Kansas City Fed CEO warns of rate rise “oversteering”

Sudden changes to interest rates have the potential to stress the economy and financial markets, according to Esther George, president and CEO of the Federal Reserve Bank of Kansas City.

In a speech entitled ‘Tightening Monetary Policy in a Tight Economy’, George highlighted that “communicating the path for interest rates is likely far more consequential than the speed with which we get there”.

George suggested moving interest rates too fast raises the prospect of “oversteering”.

The Fed has been increasing interest rates since March in attempt to curb inflation, but George noted that even before this treasury yields had already “moved up significantly”.

Additionally, financial conditions were already tightening before the March increase.

George said this is because expectations were building for significant adjustments in monetary policy.

She commented: “This is already a historically swift pace of rate increases for households and businesses to adapt to, and more abrupt changes in interest rates could create strains, either in the economy or financial markets, that would undermine the Fed’s ability to deliver on the higher path of rates communicated.”
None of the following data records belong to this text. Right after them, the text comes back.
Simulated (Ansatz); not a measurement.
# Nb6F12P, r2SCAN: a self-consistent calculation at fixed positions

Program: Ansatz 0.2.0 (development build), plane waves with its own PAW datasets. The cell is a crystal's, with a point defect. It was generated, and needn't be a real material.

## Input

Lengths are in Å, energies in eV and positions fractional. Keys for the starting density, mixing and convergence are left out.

George also indicated her surprise of discussions around recession risk, while there have also been forecasts predicting interest rate cuts for next year.

Such projections suggest that a rapid pace of rate increases brings about the risk of tightening policy more quickly than the economy and markets can adjust, according to George.

To achieve price stability, George reinforced support for the ongoing rate increases accompanied by a significant reduction in the size of the balance sheet.

“The pace at which this path unfolds will need to be carefully balanced against the state of the economy and financial markets, particularly during a time of heightened uncertainty, to effectively achieve this objective,” George concluded.

The Fed’s latest annual stress tests revealed major US banks have “strong capital levels” and could cope with a severe global recession, and absorb more than $600 billion in losses.